Search code examples
daterandomhivehiveql

Selecting date(1st of every month) from a date range in Hive


Need to generate random date(1st of every month) selected from a given date range in hive (inclusive range). For example if range is 25/12/2021 - 01/06/2022, then I want to select random date from this set of dates{01/01/2022, 01/02/2022, 01/03/2022, 01/04/2022, 01/05/2022, 01/06/2022).

Can any one guide me with my query?

I tried using

select concat('2019','-',lpad(floor(RAND()*100.0)%10+1,2,0),'-',lpad(floor(RAND()*100.0)%31+1,2,0));

but this needs date, I need to pass a column value as low range and a particular date as 2nd range. Since there are different dates for different columns for the low range to b passed.


Solution

  • You can use below code to calculate a random date between two dates.
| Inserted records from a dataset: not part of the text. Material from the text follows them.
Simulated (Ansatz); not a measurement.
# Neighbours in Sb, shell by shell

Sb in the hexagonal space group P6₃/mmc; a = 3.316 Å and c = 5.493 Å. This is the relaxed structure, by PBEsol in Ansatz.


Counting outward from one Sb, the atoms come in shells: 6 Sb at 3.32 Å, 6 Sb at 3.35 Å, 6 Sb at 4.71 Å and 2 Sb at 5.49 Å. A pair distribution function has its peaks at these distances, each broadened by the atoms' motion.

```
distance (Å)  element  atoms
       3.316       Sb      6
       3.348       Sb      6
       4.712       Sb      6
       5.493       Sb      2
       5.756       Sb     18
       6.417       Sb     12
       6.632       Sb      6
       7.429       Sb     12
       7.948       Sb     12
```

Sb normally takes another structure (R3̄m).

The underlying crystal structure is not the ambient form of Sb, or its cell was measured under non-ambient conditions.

    select trunc(date_add(start_dt, cast (datediff( end_dt,start_dt)*rand() as INT)),'MM') as random_dt
    

    You can test the logic using below code-

    select trunc(date_add('2021-01-17', cast (datediff( '2022-01-27','2021-01-17')*rand() as INT)), 'MM') as random_dt
    

    Explanation -
    Idea is to add a random number that is less than date difference to the start date.
    datediff() - This returns diff of date as INT.
    rand() - This returns a number between 0,1(both included). Which means, your start or end date can be same as random date sometime.
    date_add - This adds the random integer to the start date to generate random date. trunc(dt,'MM') - is going to return first day of the month.